Note: The best values are marked in bold.

The convergence curves of the test functions are shown in Figure 4. Analysis of the data shows that the three types of statistical data obtained by the RS-PPSO algorithm in the test of different types of benchmark functions have obvious advantages over other algorithms that participated in the comparison. As a stochastic optimization algorithm, although occasionally did not achieve the best results, it still shows the robustness of optimization capabilities.

Figure 4.

The convergence curves of test functions.

Although descriptive statistics such as the mean and standard deviation are calculated for the optimization results of the algorithms, it is necessary to further explore whether there are significant differences between the optimization performance of each algorithm. Because a seemingly existing difference may actually be caused by accident rather than inevitable. For the evaluation of experimental results data, we need to use clear and objective indicators to explain it, which is the significance of statistical test. In statistics, there is a statistical hypothesis testing called significance test, which can be used to detect whether there is a difference between the experimental groups and whether the difference is significant.

First establish statistical hypotheses, which are the prerequisites for statistical testing. Generally speaking, the hypothesis to be tested is called the null hypothesis, which is recorded as $H_0$; the hypothesis corresponding to or opposite to $H_0$ is called the alternative hypothesis, which is recorded as $H_1$. When $H_0$ is true, but the conclusion of the test supports giving up, the probability of this type of error is recorded as $\alpha$, which is called the significance level. Generally, there are three cases of $\alpha$ = 0.05, 0.025 and 0.01, which means that the error rate of the conclusion of the significance test must be less than 5% or 2.5% or 1%. An important basis for the testing decision is $P$- $Value$, which reflects the probability of an event. If $P$- $Value$ obtained by significance test is less than the significance level $\alpha$, it is considered that there is a statistical difference.

The significance test can be divided into parameter test and nonparametric test. Strictly speaking, parameter test requires samples to obey normal distribution and have the same variance. Based on this basic assumption, test whether the mean value of each sample is equal. When the data does not satisfy the hypothesis of normality and homogeneity of variance, nonparametric test based on rank should be used.

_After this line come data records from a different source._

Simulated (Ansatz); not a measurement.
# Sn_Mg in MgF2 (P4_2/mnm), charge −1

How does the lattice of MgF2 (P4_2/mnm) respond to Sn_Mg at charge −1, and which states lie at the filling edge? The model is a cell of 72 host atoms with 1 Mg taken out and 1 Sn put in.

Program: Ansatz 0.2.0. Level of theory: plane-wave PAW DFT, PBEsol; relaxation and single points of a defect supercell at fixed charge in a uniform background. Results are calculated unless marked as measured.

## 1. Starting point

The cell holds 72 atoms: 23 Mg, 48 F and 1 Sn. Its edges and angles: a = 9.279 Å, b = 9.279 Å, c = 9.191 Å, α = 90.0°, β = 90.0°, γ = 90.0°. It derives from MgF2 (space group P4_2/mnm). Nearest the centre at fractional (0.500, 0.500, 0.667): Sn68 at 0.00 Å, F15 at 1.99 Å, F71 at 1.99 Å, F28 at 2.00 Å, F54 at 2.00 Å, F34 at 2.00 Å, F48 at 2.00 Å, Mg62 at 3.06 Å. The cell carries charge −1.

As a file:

In the current experimental process, we want to judge whether the performance difference between the proposed RS-PPSO and the compared algorithms is purely opportunistic mutation or can reliably reflect the real situation of the whole. The four algorithms of PSO, RS-PSO, PPSO and RS-PPSO were independently run 30 times on 12 benchmark functions, and the optimization results were recorded. In view of the nature of the data, we choose Independent-Samples T-Test. This is a statistic method to compare whether there is a significant difference between two samples in a continuous variable, and belongs to the category of parameter test. So it can be used to complete the pairwise comparisons between RS-PPSO and PSO, RS-PSO, PPSO in terms of optimized performance. It is found that the optimization results obey normal distribution. In fact, due to the higher efficiency and accuracy of the parameter test, we can still choose the T-Test even if the data is slightly skewed. The null hypothesis of the Independent-Samples T-Test is that the mean values of the two samples are equal. Corresponding to the experiment in this article, the optimization performance of RS-PPSO and the compared algorithm is equivalent, and there is no difference (marked as ‘ $=$’). The alternative hypothesis is that there is a significant difference in optimization performance between the two algorithms. The significance level $\alpha$ is set to 0.05. If $P$- $Value<0.05$, reject the null hypothesis and accept the alternative hypothesis. If $P$- $Value>0.05$, the null hypothesis can be accepted. If there is a significant difference, then examine what the difference is. That is to compare the mean value of the optimization results, so as to judge whether the optimization performance of RS-PPSO is better than (marked as ‘ $+$’) or weaker than (marked as ‘ $-$’) the compared algorithm. The specific statistical results are shown in Table 3. From the perspective of statistics, there is a significant difference between the optimization performance of RS-PPSO and the compared algorithms in general, and it is better than the other three algorithms in most cases.

Table 3.

Independent sample T-Test results of RS-PPSO and three comparison algorithms.

Functions	PSO	RS-PSO	PPSO
$f_1$	$+$	$+$	$+$
$f_2$	$+$	$+$	$+$
$f_3$	$+$	$=$	$+$
$f_4$	$+$	$+$	$=$
$f_5$	$+$	$+$	$+$
$f_6$	$+$	$+$	$+$
$f_7$	$+$	$+$	$=$
$f_8$	$+$	$=$	$+$
$f_9$	$+$	$+$	$+$
$f_{10}$	$+$	$-$	$+$
$f_{11}$	$+$	$=$	$-$
$f_{12}$	$+$	$+$	$+$

4. Combination of RS-PPSO and BPNN

BPNN has been relatively mature in network theory, with flexible network structure and excellent nonlinear mapping capability. But its performance is closely related to samples, parameters, network structure and so on. Especially, since the network is a nonlinear system, the initial weights and biases have great influence on the optimization accuracy and convergence speed of the learning algorithm. Generally, the weights and biases of BPNN are initialized randomly. It can be said that this parameter setting method is very arbitrary, and the subsequent self-learning mechanism must be used to optimize the parameters of the model to the best state.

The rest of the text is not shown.